It’s been pretty good. I get in the car … we did two tests and this is our third race weekend. Every time I get in the car, it comes back pretty quick.

There’s some things that you take for granted. When you’re racing all the time, the way your body builds up muscle … especially ovals, you’re so offset to the left. Here it’s building up a little bit of core strength in these cars.

I always try to stay fit, so it’s good. But I notice it in my neck or my core strength, some of the things you miss out on not doing it all the time.

Is there anything you miss at all about the NASCAR schedule and everything that goes with it?

You kind of knew what your year looked like. Now the kids are out of school. What do we want to do? Go camping?

You have to make decisions a lot quicker, it seems like, where before it was planned out what your entire year looked like. You had one week here where you could go on vacation. You knew you had a Wednesday. Wednesdays are pretty open in that world. Mondays are meetings. Tuesdays are (used to) recover, Wednesdays are pretty open, like a day to go do something. Then Thursday’s a travel day.

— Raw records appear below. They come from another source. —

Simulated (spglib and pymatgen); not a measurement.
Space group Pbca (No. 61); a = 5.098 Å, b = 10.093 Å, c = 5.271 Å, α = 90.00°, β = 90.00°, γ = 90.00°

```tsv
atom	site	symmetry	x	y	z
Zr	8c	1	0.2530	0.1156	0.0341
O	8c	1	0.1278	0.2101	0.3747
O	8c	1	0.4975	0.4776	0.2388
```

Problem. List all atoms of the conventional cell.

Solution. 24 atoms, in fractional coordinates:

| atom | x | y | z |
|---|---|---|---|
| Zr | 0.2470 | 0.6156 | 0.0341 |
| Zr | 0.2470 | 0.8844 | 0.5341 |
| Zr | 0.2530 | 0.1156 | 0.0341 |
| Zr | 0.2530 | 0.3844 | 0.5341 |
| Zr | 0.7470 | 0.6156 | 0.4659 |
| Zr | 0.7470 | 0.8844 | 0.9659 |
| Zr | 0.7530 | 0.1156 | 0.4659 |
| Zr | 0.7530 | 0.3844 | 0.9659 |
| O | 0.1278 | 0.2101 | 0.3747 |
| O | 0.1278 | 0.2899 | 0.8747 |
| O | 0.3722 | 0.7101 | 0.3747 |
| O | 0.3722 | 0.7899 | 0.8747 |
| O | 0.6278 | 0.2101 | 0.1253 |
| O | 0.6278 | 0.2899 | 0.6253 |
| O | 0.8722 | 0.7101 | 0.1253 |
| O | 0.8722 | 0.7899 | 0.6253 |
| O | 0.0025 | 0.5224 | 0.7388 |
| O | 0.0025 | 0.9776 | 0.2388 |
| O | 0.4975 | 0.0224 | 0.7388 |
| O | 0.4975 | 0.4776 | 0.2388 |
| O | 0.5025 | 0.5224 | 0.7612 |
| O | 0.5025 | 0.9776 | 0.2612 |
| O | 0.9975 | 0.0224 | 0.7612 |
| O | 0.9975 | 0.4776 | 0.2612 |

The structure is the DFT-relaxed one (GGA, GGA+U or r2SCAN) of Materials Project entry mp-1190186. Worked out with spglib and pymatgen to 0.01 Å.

Now it’s a brave new world out there. Now we have a new routine. So, like, when I leave if I go camping, or if I do a four-day whitetail deer hunt over the winter, it’s hard to be away for four days from my wife and kids. That’s changed. Before it used to be so routine. They’re used to you leaving. Now when you’re gone, it’s actually tough to do.

Both kids are in school?

Yeah. Now it’s summer break, so we drove up here from North Carolina and had a little road trip. I love a road trip. The kids behaved and we had a good time.

So you’re still in North Carolina. How involved are you in the business? (His father, John, founded the Menards home improvement chain.)

I’m involved. It’s tough with having kids in school and figuring out when’s the right time to move up here if we move up here. If everything’s right up here for us to do that. There’s a lot of variables.

So the family’s all good?

Life’s good. It is what you make of it.

Is this the last time you’re going to get out racing this year?

Last one planned. We might do another one. We’ve talked about it. We’re always talking to see if we can put something else together. Right now this is the last one.